Bhasin said that a few weeks ago, she was evicted from a government flat allotted to her in 2000 without following any due process of serving her any cancellation and eviction notices. “Locks to my flat where I was not staying was broken and the "new allottees" were given charge of the place along with my belongings including valuables and important documents that have still not been given to me,” she said.

On October 19, she said, Kashmir Times’ Srinagar office— functioning in a government accommodation allotted to Kashmir Times in 1993-94 like all other newspaper offices in the Press Enclave area —was similarly locked without following due process. “All our office infrastructure including computers, printers, generators etc are locked inside to disable us from resuming our print edition in Srinagar,” she added.

“We had heard rumours from the lower-rung staff of the Estates Department that we were being evicted. But despite contacting the officers, we did not receive any response. We petitioned the Deputy Commissioner's court where the hearing has taken place but an order is pending,” she said.

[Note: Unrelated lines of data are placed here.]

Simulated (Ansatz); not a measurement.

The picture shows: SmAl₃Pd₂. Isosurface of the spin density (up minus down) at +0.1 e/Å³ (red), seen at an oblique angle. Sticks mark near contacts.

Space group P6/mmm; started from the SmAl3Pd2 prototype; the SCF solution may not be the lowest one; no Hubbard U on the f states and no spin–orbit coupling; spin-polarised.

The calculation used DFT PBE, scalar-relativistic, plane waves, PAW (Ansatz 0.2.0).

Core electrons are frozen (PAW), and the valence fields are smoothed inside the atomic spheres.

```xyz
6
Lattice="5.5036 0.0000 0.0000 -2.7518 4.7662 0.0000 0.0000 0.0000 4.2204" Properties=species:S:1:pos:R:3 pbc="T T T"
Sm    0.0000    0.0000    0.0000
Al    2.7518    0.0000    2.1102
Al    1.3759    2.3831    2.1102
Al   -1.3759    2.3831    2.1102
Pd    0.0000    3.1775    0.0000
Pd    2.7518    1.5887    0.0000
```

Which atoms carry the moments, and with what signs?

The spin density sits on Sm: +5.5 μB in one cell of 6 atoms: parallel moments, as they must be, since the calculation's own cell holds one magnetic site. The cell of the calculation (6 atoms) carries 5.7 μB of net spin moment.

A senior official of the Estates Department said the allotment was in the name of late Vaid Bhasin and they had communicated to Kashmir Times that the allotment would be cancelled. He said the process for the same was going on for the past six months. However, Anuradha Bhasin said the Estates Department never conveyed the same to Kashmir Times. She said there was a dispute over it and the building was not transferred in any other name.